The conclusion is that 1) fs must be at least twice the frequency limit of the human auditory system (20 kHz) to be able to reproduce an accurate audio signal, and 2) the bandwidth of the audio signal must be less than half of fs . The second conclusion is called the Nyquist-Shannon sampling theorem(*5O).

The first conclusion leads to the system design parameter of selecting a sample frequency of at least 40 kHz to allow an accurate representation of signals up to the hearing limit of 20 kHz. But the second conclusion makes it very difficult to do so, because most audio signals that come into a digital audio system - eg. the output of a microphone - possess frequency components above 20 kHz. With a sampling frequency of 40 kHz, the frequencies above 20 kHz must be attenuated by an analogue anti aliasing (low pass) filter with a brickwall slope to prevent them from entering the audible hearing range.

In the analogue world, its impossible to design a brickwall filter with infinitive roll-off. The solution is to select a slightly higher sampling frequency to allow a less steep roll-off of the low pass filter. But still, a high roll-off slope creates phase shifts in the high frequency range - so to ensure phase linearity in the analogue anti aliasing filter, the sampling rate should be as high as possible. With the conception of the CD standard, Philips and Sony settled on a 44.1 kHz sampling rate as the optimal compromise between analogue filter design and CD storage capacity - leaving only 2 kHz for the roll-off, so the analogue filters on the first CD players where very tight designs. For broadcast and live applications, 48 kHz became the standard, allowing for slightly less tight anti aliasing filter designs. Some years later, with the availability of faster digital processing, the sampling rate could be set to a much higher level to allow much simpler analogue filters to be used - the processing to prevent aliasing could then be performed in the digital domain. This concept is called ‘oversampling’, now used by virtually all manufacturers of A/D and D/A converters(*5P).

All professional digital audio systems on the market today are capable of using a sample rate of at least 44.1 kHz with oversampling A/D and D/A converters, ensuring accurate full bandwidth conversion and processing of audio signals.

5.4 Timing issues

Signal propagation through cables happens at close to light speed - 299.792.458 meters per second(*5Q). The speed is limited by the cable’s insulation - an unshielded cable will transfer audio signals at approximately 96% of the light speed, a coaxial cable at appr. 66%. Because of this limitation, a 100 meter coaxial cable will induce approximately 0,5 microseconds delay. Semiconductors also induce delays - a 74HC4053 analogue switch (an integrated circuit used in many remote-controlled head amps) typically adds 4 nanoseconds delay to the signal path(*5R).
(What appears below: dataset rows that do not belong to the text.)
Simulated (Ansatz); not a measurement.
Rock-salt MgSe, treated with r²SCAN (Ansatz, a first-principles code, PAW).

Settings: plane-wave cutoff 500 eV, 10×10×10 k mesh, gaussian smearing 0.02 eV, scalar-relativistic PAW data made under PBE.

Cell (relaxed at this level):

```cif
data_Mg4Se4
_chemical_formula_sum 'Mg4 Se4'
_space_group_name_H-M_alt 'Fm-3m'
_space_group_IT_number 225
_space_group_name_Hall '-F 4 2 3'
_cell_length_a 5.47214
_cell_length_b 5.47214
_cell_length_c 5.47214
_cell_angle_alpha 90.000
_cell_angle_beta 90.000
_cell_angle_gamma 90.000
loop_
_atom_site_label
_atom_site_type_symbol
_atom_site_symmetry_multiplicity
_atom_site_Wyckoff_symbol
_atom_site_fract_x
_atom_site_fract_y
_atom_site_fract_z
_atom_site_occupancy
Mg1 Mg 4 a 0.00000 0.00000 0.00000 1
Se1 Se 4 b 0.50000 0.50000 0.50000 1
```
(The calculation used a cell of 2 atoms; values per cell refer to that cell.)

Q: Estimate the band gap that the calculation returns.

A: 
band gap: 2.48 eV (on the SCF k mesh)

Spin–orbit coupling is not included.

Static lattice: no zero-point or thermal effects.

Analogue signal distribution and processing circuits operate with this limitation - which normally does not affect audio quality unless for example the cabling spans more than 1,8 kilometers, lifting the delay above the 6 microseconds hearing limit.

Digital systems however operate at much lower speeds because signals are chopped in samples and then distributed and processed sample-by-sample - which requires a multiple of the sample time involved. For digital audio systems with a 48kHz sampling rate, the sample time is 20.8 microseconds - well above the 6 microseconds hearing limit. Where dynamic range and frequency range of digital audio systems have developed to span almost outside the reach of the human auditory system, time performance is a bottleneck that can not be solved. Instead, system designers and operators will have to study the time performance of their digital systems in detail, and take countermeasures to limit the consequences for audio quality as much as they can for every individual system design.

With analogue systems, engineers only had to concern themselves with the acoustic timing issues of microphone and speaker placement. With the introduction of digital (networked) audio systems, this task is expanded with the concern for digital timing or latency. The acoustic and digital timing issues basically cause the same effects, requiring a combined approach to achieve a high audio quality.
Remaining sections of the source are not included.